2008-06-15
Why DNS blocklists return information as IP addresses
Especially in light of the difficulties that they present in returning multiple bits of information, you might sensibly ask why DNS blocklists opt to return information as IP addresses, instead of something more flexible. A related question is why DNSBLs are queried in such an odd way, by reversing the octets of the host address you're interested in.
The IP address thing is simple: everyone has has gethostbyname() or
its equivalent in their standard library. Especially if you just want
a yes or no answer (and that's what DNSBLs started as and are still
mostly used for), gethostbyname() gives you a simple and basically
hassle-free basic interface. It also has the right failure mode for a
cautious system; if you can't talk to the DNSBL for any reason, the
lookup fails and you assume that the host isn't blocklisted.
Using any other DNS record type to return information requires people to write much more involved custom code to do direct DNS queries, which is usually much more complicated even if you have a high level library to handle a bunch of the details, and really more complicated if you don't. (Trust me, decoding DNS response packets is not fun for any part of the family.)
The reversed octets query format is for historical reasons. The first
DNSBL was mostly aimed at listing
entire bad networks and subnets, not individual hosts, and was probably
not using a custom nameserver. If you want to list a lot of things
with bind you want to use wildcard records, but wildcards can only
come at the start of a DNS name (at the end of the lookups, which go
right to left), not in the middle. So if you are going to use wildcard
records to cover subnets, you need to reverse the octets so you can put
the wildcard in the right place, letting you list 24.10.0.0/16 by just
creating a *.10.24.your.dnsbl PTR record.
(These days none of this applies any more; most DNSBLs that
people use list individual hosts instead of subnets, and I believe that
most of them use custom nameservers because loading several hundred
thousand records into bind doesn't work too well.)
2008-06-11
Designing a usable DNS Blocklist result format
It's relatively common for DNS blocklists to want to encode a certain amount of information in their results, ranging from the source of the information to how reliable they consider the results. For sensible reasons, DNS blocklists have to encode this information in the IP address or addresses that they return.
As it turns out, there is a useful way and a not so useful way to encode this information, because of the limitations of mailer support for DNSBL lookups. Most mailers can ask only two questions: 'is this host listed at all?' and 'is this host listed with a specific IP address?'
(Even when mailers support more, I believe that those two are the easiest two conditions to use.)

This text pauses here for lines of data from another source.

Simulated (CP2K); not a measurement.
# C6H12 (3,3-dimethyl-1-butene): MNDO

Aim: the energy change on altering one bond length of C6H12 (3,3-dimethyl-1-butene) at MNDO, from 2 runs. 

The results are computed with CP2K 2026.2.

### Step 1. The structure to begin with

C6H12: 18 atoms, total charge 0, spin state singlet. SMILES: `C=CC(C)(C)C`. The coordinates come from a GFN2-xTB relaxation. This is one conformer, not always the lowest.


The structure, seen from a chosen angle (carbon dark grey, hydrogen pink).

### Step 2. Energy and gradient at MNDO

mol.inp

There are two natural ways to encode multiple pieces of information in
DNSBL results. One of them is to return multiple IP addresses, each
one representing one piece of information; the other is to encode all
of the information into a single IP address (using several octets, or
encoding an octet by ORing flags together, or both). Now consider
what happens if you want to know only one piece of information in your
mailer, for example 'is this host blocked with high confidence'.
If the DNSBL encodes multiple pieces of information in a single IP address and you want only one piece, you probably have no good way of extracting it and matching on it; instead you have to inventory all of the different IP addresses that it might be encoded into. However, if the DNSBL encodes the information into multiple IP addresses, you have a simple check; 'does the DNSBL return IP <X> for this host'.
Thus, I believe that the most useful and best way for DNSBLs to encode multiple pieces of information is to return multiple IP addresses for each lookup, each one encoding one specific bit of information. Encoding several pieces of information in one IP address only makes sense if you are very confidant that most people will want to use them together and will never want to check just one.